As I topped Brickyard Bridge with the sun just rising over the Ashepoo River last June, the S.C. Department of Natural Resources' Bear Island Wildlife Management Area stretched out before me, 12,000 acres of mixed upland and wetland habitats — ideal territory for birdwatching. On this trip, however, I had a very specific goal in mind that did not involve birds. I was headed for an isolated freshwater slough on the western side of the property where golden cannas bloom in June.
Considered somewhat rare in South Carolina — though native — golden cannas grow in marshy spots and wet ditches, usually in small patches. Ten years ago, I'd stumbled onto a large stand of these showy flowers near the Ashepoo River at a spot known as "Off Island." Finding them in bloom again seemed like a good excuse to experience this huge natural area in summer.
About a half mile before the WMA's main entrance, I made a right turn off Bennetts Point Road at the spot where several large live oaks mark the corner of Bear Island's first impoundment on the west side, Mid Pond. Just off the road, a small wooden sign identifies this high spot as Nancy Hill. I drove past the staff residence on the right through a red gate (this gate is sometimes locked), and continued another hundred yards or so to the primitive camping area used during Bear Island's scheduled deer hunts to two similar gates, both locked as usual.
From here I would have to walk. Visitors to Bear Island can drive only the main road on the east side, but are free to walk any of the property's miles of dikes during daylight hours in the months that the property is open for general public visitation. [Note: Generally, Bear Island is closed for special lottery-drawn hunts from late October through early February. Please check the DNR website www.dnr.sc.gov for exact dates before scheduling a visit.]

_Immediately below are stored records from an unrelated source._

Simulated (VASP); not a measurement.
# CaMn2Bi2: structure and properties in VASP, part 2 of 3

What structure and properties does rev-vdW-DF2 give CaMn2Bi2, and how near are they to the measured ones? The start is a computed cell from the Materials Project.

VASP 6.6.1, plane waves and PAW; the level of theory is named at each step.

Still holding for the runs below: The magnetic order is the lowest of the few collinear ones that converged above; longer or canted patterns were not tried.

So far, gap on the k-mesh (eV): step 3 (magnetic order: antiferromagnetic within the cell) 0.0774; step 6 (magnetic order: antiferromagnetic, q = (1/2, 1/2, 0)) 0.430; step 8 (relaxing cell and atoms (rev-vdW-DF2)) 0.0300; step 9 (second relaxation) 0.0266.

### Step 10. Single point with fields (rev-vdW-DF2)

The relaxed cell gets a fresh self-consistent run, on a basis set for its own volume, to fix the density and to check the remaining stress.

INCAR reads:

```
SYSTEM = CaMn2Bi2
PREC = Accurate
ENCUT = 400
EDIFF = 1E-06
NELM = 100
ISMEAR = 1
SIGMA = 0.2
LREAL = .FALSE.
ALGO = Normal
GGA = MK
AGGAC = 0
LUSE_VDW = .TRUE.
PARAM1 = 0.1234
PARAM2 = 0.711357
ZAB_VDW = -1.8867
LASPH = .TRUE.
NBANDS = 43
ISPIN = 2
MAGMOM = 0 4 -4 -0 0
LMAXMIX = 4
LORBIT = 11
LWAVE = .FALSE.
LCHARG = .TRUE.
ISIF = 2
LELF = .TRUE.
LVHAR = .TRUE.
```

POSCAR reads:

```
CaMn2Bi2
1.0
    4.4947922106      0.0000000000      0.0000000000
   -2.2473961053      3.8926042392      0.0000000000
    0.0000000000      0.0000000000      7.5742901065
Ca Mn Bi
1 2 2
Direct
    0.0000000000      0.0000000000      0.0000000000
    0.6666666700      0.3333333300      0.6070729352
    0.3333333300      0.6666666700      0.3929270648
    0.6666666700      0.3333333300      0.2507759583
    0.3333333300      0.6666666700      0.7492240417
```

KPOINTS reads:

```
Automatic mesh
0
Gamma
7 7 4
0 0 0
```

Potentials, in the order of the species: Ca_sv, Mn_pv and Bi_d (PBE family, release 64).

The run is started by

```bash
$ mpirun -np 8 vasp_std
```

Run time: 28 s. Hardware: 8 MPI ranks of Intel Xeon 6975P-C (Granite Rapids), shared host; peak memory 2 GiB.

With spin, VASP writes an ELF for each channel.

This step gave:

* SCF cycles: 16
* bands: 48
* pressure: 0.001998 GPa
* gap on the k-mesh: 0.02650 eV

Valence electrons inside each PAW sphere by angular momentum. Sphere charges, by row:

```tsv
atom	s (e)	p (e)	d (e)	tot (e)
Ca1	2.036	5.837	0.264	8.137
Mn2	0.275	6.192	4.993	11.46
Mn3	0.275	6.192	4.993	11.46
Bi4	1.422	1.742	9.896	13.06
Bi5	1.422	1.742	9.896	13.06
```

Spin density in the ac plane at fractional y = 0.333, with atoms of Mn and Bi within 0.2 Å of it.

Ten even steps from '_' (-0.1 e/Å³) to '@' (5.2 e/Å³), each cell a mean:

I had calculated the distance to the cannas at about two and a half miles from the campground, and I had come prepared with long pants, long-sleeved shirt and plenty of bug spray. Ignoring the gate on the right, I ducked under the gate straight ahead and walked quickly through a short stretch of second growth pine with the Mid Pond impoundment visible on my left. The road soon opened up to a dike with impoundments on both sides. With the low sun at my back for much of this walk, I would have good light for identifying birds and for photography.
With the waterfowl of winter and the shorebirds of spring now just a memory, a different array of summer birds went about the serious business of nesting. Chief among these, red-winged blackbirds called from both sides, the males active and vocal while the drab females foraged among the groundsel trees and invasive Chinese tallow trees lining the dikes. Four or five great egrets fished the open water, deep enough to reach their bellies. The team at Bear Island keeps most of the property's impoundments deep at this time of year to encourage the growth of widgeon grass and dwarf spike rush, favorite foods of wintering waterfowl.
A great blue heron glided in to join the egrets, as a laughing gull circled overhead, looking for anything it might scavenge, and an anhinga watched from a weathered snag. All these water birds probably had distant nests somewhere in one of the ACE Basin's many wading bird rookeries, but had come here to feed. A pair of moorhens, their nesting obviously completed, swam out of the grass with four downy black chicks in tow.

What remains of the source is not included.